The AST produced by your parser should be represented as an S-expression. These are nested lists (whose elements may also be lists, and so forth), representing sub-trees of the AST. Below, we describe the format that we would like you to use for S-expressions — in particular, what we will be looking for in the automated testing.
Implicit and explicit S-expressions
Each S-expression will have one of two formats: either
· An explicit S-expression, whose first element is a ‘header label’. These describes a specific syntactic structure with a specific number of expected elements after the header; or
· An implicit S-expression, consisting of a list of zero or more entries. These may have any number of elements, but do not have a header, so that their syntactical role must be determined from context.
We use ‘implicit’ S-expression only in a few places, where their meaning is clear:
1. The very top level of the AST (representing a program as a sequence of function declarations);
2. Block expressions (representing a block simply as a list of sub-expressions);
3. Lists of function parameters or function arguments.
Every other part of the AST is represented by an ‘explicit’ S-expression — except for parts of the language corresponding to ‘expression tokens’ as above, which we represent simply with the very same tokens.
List of S-expression types
As noted above, the AST may contain some S-expressions with header labels (describing their role in the AST), and some without. The header labels are the following:
FunDecl Asgmt BinOpExpr FunInvoc
IfStmt WhileLoop RepeatLoop
Apart from FunDecl, these all indicate different sorts of expressions.
The following are the types of S-expression, which we may use to represent the different parts of an AST for the language above.
· Top-level programs are represented by an implicit S-expression, consisting simply of one or more function declarations:
[ (fun-decl-1) , (fun-decl-2) , … ]
These have no header, as no context is required to interpret the top level of an AST in this language.
· Function declarations are represented by an S-expression with a “FunDecl” header, which specify an identifier token (fn-name-idfr) for the function, a return type token (return-type), a list of parameters, and a function body:
[FunDecl, (fn-name-idfr), (return-type), [list of parameters], (fn-body) ]
The list of parameters is provided as a list, of zero or more pairs, where each pair consists of an identifier token (representing a parameter name) and a type:
[ [(param-1-idfr), (type-1)], [(param-2-idfr), (type-2)], … ]
The function body (fn-body) is given by an S-expression for a BLOCK element, as described below.

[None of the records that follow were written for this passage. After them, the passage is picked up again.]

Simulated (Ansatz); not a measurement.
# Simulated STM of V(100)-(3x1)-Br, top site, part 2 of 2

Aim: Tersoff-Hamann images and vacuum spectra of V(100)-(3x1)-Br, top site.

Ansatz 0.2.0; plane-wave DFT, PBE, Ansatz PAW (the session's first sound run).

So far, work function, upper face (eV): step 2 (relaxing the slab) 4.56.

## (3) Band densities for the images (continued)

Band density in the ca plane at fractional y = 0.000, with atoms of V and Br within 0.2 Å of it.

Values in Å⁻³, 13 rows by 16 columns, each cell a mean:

· Block expressions are represented by an S-expression without a header, consisting simply of the list of one or more expressions in the block:
[ (expr-1), (expr-2), … ]
Note that some of these expressions may themselves be blocks, in which case they are also headerless S-expressions.
· Assignment expressions are represented by an S-expression with an “Asgmt” header, and two entries: an identifier (idfr) being assigned to, and an expression (expr) which we are assigning to it.
[Asgmt, (idfr), (expr) ]

· Binary operator expressions are represented by an S-expression with a “BinOpExpr” header, and three entries: a binary operator token, and the two expressions involved in the operation.
[BinOpExpr, (operator-token), (expr-1), (expr-2) ]

· Function invocations are represented by an S-expression with a “FunInvoc” header, and two entries: an identifier (idfr) representing the function name, and a list of arguments to the function:
[FunInvoc, (idfr), [list of arguments] ]
The list of arguments consists of a list of zero or more expressions (similar to a block, but with a different meaning).
· If-statements, while loops and repeat loops are represented with similar S-expressions, respectively using headers “IfStmt”, “WhileLoop”, and “RepeatLoop”, which have an expression representing the condition of the loop or if-statement, and either one block S-expression (for a loop body) or two block S-expressions (for the then-body and the else-body of an if-statement).
· [IfStmt, (expr), (then-body), (else-body) ]
· [WhileLoop, (expr), (loop-body) ]
[RepeatLoop, (expr), (loop-body) ]
Input/output specification
Your overall program is essentially the combination of the lexer and parser described above:
· it receives a string as input from System.in, using whitespace to separate tokens but otherwise ignoring it;
· it parses it, produces an AST, and prints it as an S-expression to System.out.
We do not impose any constraints on what spaces or newlines your output contains. However, we are happy to offer you a Java class to pretty print these expressions, which may help you to debug your code. You might wish to produce your S-expression as a String, provide this as input to the pretty printer, and then produce the resulting string to System.out.
Note. For this task, you can assume all input to be lexically and syntactically valid.
Examples
Here is a lexically and syntactically valid input.
int main() { fun(1, 2, 3) }
int fun(int x, int y, int z) { if (x == y) then { z } else { 0 } }
After lexing, it is turned into the following token stream. (You would not print this as output.)
IntType, Idfr(“main”), LParen, RParen, LBrace, Idfr(“fun”),
LParen, IntLit(1), Comma, IntLit(2), Comma, IntLit(3),
RParen, RBrace, IntType, Idfr(“fun”), LParen, IntType,
Idfr(“x”), Comma, IntType, Idfr(“y”), Comma, IntType,
Idfr(“z”), RParen, LBrace, If, LParen, Idfr(“x”),
Eq, Idfr(“y”), RParen, Then, LBrace, Idfr(“z”),
RBrace, Else, LBrace, IntLit(0), RBrace, RBrace
After parsing, we get the following S-expression (as formatted by the Java class to pretty print these expressions), which we would print to System.out:
[
[FunDecl,
Idfr(“main”),
IntType,
[],
[
[FunInvoc,
Idfr(“fun”),
[IntLit(1),
IntLit(2),
IntLit(3)]
]
]
],
[FunDecl,
Idfr(“fun”),
IntType,
[
[Idfr(“x”), IntType],
[Idfr(“y”), IntType],
[Idfr(“z”), IntType]
],
[
[IfStmt,
[BinOpExpr,
Eq,
Idfr(“x”),
Idfr(“y”)],
[Idfr(“z”)],
[IntLit(0)]
]
]
]
]
(Do not worry about the formatting — this is something which we can take care of in the automated testing.)